On the other hand, my impression that a Fairmont could be a driver’s car was based on Car and Driver articles I read when I was less than ten years old. By the time I got my license in 1985, there were no Fairmonts left to drive where I lived.
I have noted on this site more than once that my favorite car rentals when I lived in Manhattan and did not own a car were Ford Fairmonts. They seemed crisp and cleanly designed, had good visibility looking out, retained my comfortable if outdated relationship with RWD, and with the 302 V8, were nicely quick.
But, I never owned one new or used, so it appears some may not have exhibited the results of “Quality Being Job 1”.
Except for the grille, the lead image looks remarkably like a 1978 Malibu.
There was a repost a while back of a combined review of the station wagon versions of the Aspen, Fairmont, and Malibu. Don’t remember the outcome, but they were all definitely comparable.
Something worth noting is that the lighter Fox-chassis Fairmont came at the expense of thinner sheetmetal. In that regard, the heavier, old-tech Mopar compacts at least felt more substantial. The Chevy was somewhere in-between.
This being a design I *should* like – boxy, early 80s, etc, for the most part I have a negative feeling towards Fairmonts; there was one in my neighborhood when I was an early teen (’82/’83?) and it was a very basic one, already beat halfway to death, and owned by a family that on one hand seemed to struggle but also had a serious attitude about it, not endearing themselves in any way. Since then I can’t feel the love for these. (Although I would perhaps clear out some garage space for an ’88 or so Mustang LX 5.0)
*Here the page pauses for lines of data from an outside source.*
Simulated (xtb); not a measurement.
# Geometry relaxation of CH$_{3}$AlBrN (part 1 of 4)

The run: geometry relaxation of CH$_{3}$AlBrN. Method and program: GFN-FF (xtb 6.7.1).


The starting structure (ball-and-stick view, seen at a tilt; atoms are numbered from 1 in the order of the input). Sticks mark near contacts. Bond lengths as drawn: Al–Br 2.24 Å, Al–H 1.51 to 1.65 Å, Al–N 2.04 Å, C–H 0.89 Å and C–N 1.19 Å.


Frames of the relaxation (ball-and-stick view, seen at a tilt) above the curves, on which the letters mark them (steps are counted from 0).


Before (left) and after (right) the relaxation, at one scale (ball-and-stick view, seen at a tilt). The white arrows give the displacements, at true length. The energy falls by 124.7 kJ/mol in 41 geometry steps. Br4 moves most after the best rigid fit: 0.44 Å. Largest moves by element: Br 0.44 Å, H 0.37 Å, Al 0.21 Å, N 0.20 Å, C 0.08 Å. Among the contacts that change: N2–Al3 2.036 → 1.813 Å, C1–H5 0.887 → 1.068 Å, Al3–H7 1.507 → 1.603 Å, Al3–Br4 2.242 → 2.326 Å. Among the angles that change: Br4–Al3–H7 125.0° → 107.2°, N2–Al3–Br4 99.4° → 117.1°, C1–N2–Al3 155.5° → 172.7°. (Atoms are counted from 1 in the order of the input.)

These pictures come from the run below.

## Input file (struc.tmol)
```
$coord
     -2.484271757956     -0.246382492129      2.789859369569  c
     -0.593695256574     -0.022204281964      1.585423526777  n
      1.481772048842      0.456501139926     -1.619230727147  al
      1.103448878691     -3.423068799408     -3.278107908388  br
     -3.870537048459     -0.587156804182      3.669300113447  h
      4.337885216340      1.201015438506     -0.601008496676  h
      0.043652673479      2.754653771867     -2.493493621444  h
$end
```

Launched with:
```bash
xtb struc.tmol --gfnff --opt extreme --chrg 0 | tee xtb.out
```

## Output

We curiously had two of the successors to these, an ’83 and an ’84 mini-LTD at the same time in the late ’80s, early ’90s, one loaded, the other base. Both had their issues, and while good freeway cruisers, were both replaced by non-Ford products. In hindsight, these had to be the most basic type of vehicle ever built with decades of experience building them (normal engines, RWD), and yet there were definitely some heavy wrenching sessions. I can’t 100% blame Ford as they were used when we got them so who knows of their pre-history, but then again Ford isn’t building/selling these types of cars anymore either, so maybe history eventually caught up.
Do I see even here a little bit of a FIAT 130 Coupé ?
I bought a used ’78 Ford Fairmont Futura right after I graduated from college. By then I had sold the Fiat 128 that had a number of issues and I was driving my ’64 Mercury. The Mercury was using way too much oil and I needed a car I could count on as a daily driver. I found the Furtura at a local dealer and really liked the styling and the light blue color. The miles were fairly low for the year but it needed a little love. It was kind of unusual in that it had a 3 speed with the shifter on the floor and but also had A/C. They just got it in on a trade and had not done any work to it yet. The price was good and so I bought it and worked on it while looking for my first career job. I had the car for several years and the problems were limited to the A/C which worked somewhat, blowing cool but not cold air and the clutch had to be replaced despite being fairly new (I was told). It was a good car for me at the time and I had no regrets buying it.
The thing about these that always confused me a little bit was its size classification. Rudiger referenced a comparison between the wagon versions of the Aspen, Malibu and Fairmont. I never understood how the Fairmont could be classified as a compact, but the Malibu (which, to my untrained eye, looks about the same size) was called a midsized car.
Not as nicely finished as a Malibu, I drew a straight line from the Fairmont to that car and not the Citation.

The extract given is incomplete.